Re: [PATCH v5 00/21] Virtual Swap Space

From: Nhat Pham

Date: Sat Apr 11 2026 - 21:42:08 EST

n Wed, Mar 25, 2026 at 11:36 AM YoungJun Park <youngjun.park@xxxxxxx> wrote:
>
> On Fri, Mar 20, 2026 at 12:27:14PM -0700, Nhat Pham wrote:
> >
> > This patch series is based on 6.19. There are a couple more
> > swap-related changes in mainline that I would need to coordinate
> > with, but I still want to send this out as an update for the
> > regressions reported by Kairui Song in [15]. It's probably easier
> > to just build this thing rather than dig through that series of
> > emails to get the fix patch :)
>
> Hi Nhat,
>
> I wanted to fully understand the patches before asking questions,
> but reviewing everything takes time, and I didn't want to miss the
> timing. So let me share some thoughts and ask about your direction.
>
> These are the perspectives I'm coming from:
>
> Pros:
> - The architecture is very clean.
> - Zero entries currently consume swap space, which can prevent
> actual swap usage in some cases.

Yeah not just zero entries. Compressed entries consuming a static
space also makes no sense to me.

> - It resolves zswap's dependency on swap device size.
> - And so on.
>
> Cons:
> - An additional virtual allocation step is introduced per every swap.
> - not easy to merge (change swap infrastructure totally?)
>
> To address the cons, I think if we can demonstrate that the
> benefits always outweigh the costs, it could fully replace the
> existing mechanism. However, if this can be applied selectively,
> we get only the pros without the cons.
>
> 1. Modularization
>
> You removed CONFIG_* and went with a unified approach. I recall
> you were also considering a module-based structure at some point.
> What are your thoughts on that direction?
>

The CONFIG-based approach was a huge mess. It makes me not want to
look at the code, and I'm the author :)

> If we take that approach, we could extend the recent swap ops
> patchset (https://lore.kernel.org/linux-mm/20260302104016.163542-1-bhe@xxxxxxxxxx/)
> as follows:
> - Make vswap a swap module
> - Have cluster allocation functions reside in swapops
> - Enable vswap through swapon

Hmmmmm.

>
> I think this could result in a similar structure. An additional
> benefit would be that it enables various configurations:
>
> - vswap + regular swap together
> - vswap only
> - And other combinations
>
> And merge is not that hard. it is not the total change of swap infra structure.
>
> But, swapoff fastness might disappear? it is not that critical as I think.

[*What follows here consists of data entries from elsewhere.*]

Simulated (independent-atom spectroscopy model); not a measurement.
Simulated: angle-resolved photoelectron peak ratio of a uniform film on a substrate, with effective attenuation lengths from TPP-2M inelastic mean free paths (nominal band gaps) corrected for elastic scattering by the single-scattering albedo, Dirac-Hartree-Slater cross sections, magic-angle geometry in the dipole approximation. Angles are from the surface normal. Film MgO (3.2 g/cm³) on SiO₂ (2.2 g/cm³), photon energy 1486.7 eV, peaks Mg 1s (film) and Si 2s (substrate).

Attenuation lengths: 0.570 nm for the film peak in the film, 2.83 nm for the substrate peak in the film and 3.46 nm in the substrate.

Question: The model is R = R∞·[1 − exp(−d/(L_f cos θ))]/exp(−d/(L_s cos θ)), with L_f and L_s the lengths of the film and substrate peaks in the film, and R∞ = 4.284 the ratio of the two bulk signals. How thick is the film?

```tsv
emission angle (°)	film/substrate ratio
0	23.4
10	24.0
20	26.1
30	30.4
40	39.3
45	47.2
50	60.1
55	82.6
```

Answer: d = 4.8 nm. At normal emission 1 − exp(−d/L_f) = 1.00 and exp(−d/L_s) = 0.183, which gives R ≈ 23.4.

Yeah that's not critical. It's a cool beans optimization but nobody
does swapoff and expect fast ;)

(It is a lot cleaner tho but again not my first priority).

>
> 2. Flash-friendly swap integration (for my use case)
>
> I've been thinking about the flash-friendly swap concept that
> I mentioned before and recently proposed:
> (https://lore.kernel.org/linux-mm/aZW0voL4MmnMQlaR@yjaykim-PowerEdge-T330/)
>
> One of its core functions requires buffering RAM-swapped pages
> and writing them sequentially at an appropriate time -- not
> immediately, but in proper block-sized units, sequentially.
>
> This means allocated offsets must essentially be virtual, and
> physical offsets need to be managed separately at the actual
> write time.
>
> If we integrate this into the current vswap, we would either
> need vswap itself to handle the sequential writes (bypassing
> the physical device and receiving pages directly), or swapon
> a swap device and have vswap obtain physical offsets from it.
> But since those offsets cannot be used directly (due to
> buffering and sequential write requirements), they become
> virtual too, resulting in:
>
> virtual -> virtual -> physical
>
> This triple indirection is not ideal.
>
> However, if the modularization from point 1 is achieved and
> vswap acts as a swap device itself, then we can cleanly
> establish a:
>
> virtual -> physical

I read that thread sometimes ago. Some remarks:

1. I think Christoph has a point. Seems like some of your ideas ( are
broadly applicable to swap in general. Maybe fixing swap infra
generally would make a lot of sense?

2. Why do we need to do two virtual layers here? For example, If you
want to buffer multiple swap outs and turn them into a sequential
request, you can:

a. Allocate virtual swap space for them as you wish. They don't even
need to be sequential.

b. At swap_writeout() time, don't allocate physical swap space for
them right away. Instead, accumulate them into a buffer. You can add a
new virtual swap entry type to flag it if necessary.

c. Once that buffer reaches a certain size, you can now allocate
contiguous physical swap space for them. Then flush etc. You can flush
at swap_writeout() time, or use a dedicated threads etc.

Deduplication sounds like something that should live at a lower layer
- I was thinking about it for zswap/zsmalloc back then. I mean, I
assume you don't want content sharing across different swap media? :)
Something along the line of:

1. Maintain an content index for swapped out pages.

2. For the swap media that support deduplication, you'll need to add
some sort of reference count (more overhead ew).

3. Each time we swapped out, we can content-check to see if the same
piece of conent has been swapped out before. If so, set the vswap
backend to the physical location of the data, increment some sort of
reference count (perhaps we can use swap count) of the older entry,
and have the swap type point to it.

But have you considered the implications of sharing swap data like
this? I need to read the paper you cite - seems like a potential fun
read. But what happen when these two pages that share the content
belong to two different cgroups? How does the
charging/uncharging/charge transferring story work? That's one of the
things that made me pause when I wanted to implement deduplication for
zswap/zsmalloc. Zram does not charge memory towards cgroup, but zswap
does, so we'll need to handle this somehow, and at that point all the
complexity might no longer be worth it.

>
> relationship within it.
>
> I noticed you seem to be exploring collaboration with Kairui
> as well. I'm curious whether you have a compromise direction
> in mind, or if you plan to stick with the current approach.

I do have some ideas while discussing with Kairui. I'm still figuring
that part out though.

What I'm working on right now is tracing all the inherent overhead of
swap virtualization, regardless of the method we use.

>
> P.S. I definitely want to review the vswap code in detail
> when I get the time. great work and code.
>
> Thanks,
> Youngjun Park
>